Readers will no doubt remember the scandalous tale of WWF thugs attacking forest peoples in Cameroon. But apparently it doesn't stop there. French TV station Canal Plus has recently uncovered widespread human rights abuses in the WWF-sponsored Kanha Tiger Reserve in India. There's a transcript of the programme here.
...in the Kanha Reserve, 2200 families are affected. Some villages...will be resettled. Others...simply removed, with no place for their inhabitants to stay. From this document we learn that resettlements began forty years ago and that dozens of villages...have been eradicated like the others. We also find that, in the two other reserves on Nouvelle Frontières' tour, people are being moved left, right and centre. 2374 more families. At least 22,000 people resettled.
Some of these tribes are apparently thought to have been living in the forest for 20,000 years.

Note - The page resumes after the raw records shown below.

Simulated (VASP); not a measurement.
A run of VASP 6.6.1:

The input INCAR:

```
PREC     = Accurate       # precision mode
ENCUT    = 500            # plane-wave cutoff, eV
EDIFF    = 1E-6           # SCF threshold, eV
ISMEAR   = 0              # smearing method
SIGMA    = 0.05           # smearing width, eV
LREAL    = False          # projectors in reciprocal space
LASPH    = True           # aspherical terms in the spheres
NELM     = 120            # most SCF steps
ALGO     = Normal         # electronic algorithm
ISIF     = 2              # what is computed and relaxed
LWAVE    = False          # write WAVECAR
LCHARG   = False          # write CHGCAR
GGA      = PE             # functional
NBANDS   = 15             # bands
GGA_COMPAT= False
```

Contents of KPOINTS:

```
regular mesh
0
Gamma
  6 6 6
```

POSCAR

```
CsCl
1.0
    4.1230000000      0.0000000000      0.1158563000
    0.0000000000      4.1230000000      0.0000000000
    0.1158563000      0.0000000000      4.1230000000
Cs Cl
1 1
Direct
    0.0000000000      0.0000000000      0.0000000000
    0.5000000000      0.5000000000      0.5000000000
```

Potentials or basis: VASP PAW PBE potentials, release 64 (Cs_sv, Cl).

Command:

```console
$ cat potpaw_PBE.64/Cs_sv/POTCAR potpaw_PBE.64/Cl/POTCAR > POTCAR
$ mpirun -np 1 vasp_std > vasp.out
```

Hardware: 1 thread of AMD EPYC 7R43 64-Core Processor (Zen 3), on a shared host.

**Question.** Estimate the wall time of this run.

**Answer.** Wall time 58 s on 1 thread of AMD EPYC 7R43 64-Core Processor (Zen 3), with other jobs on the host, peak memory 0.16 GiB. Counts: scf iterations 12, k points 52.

The director of Survival International, a charity that tries to defend native peoples from threats such as those posed by the environmentalists is quoted as saying:
So-called ‘conservation’ continues to destroy tribal peoples as it has for generations. They’ve never threatened the tigers, who would do better if the tribes remained and the tourists stopped. Tribal peoples are generally better conservationists anyway than industrial-sized NGOs like WWF which stand by in silence while the parks forcibly evict people like Sukhdev and his family. It’s time these evictions are stopped and this scandal exposed.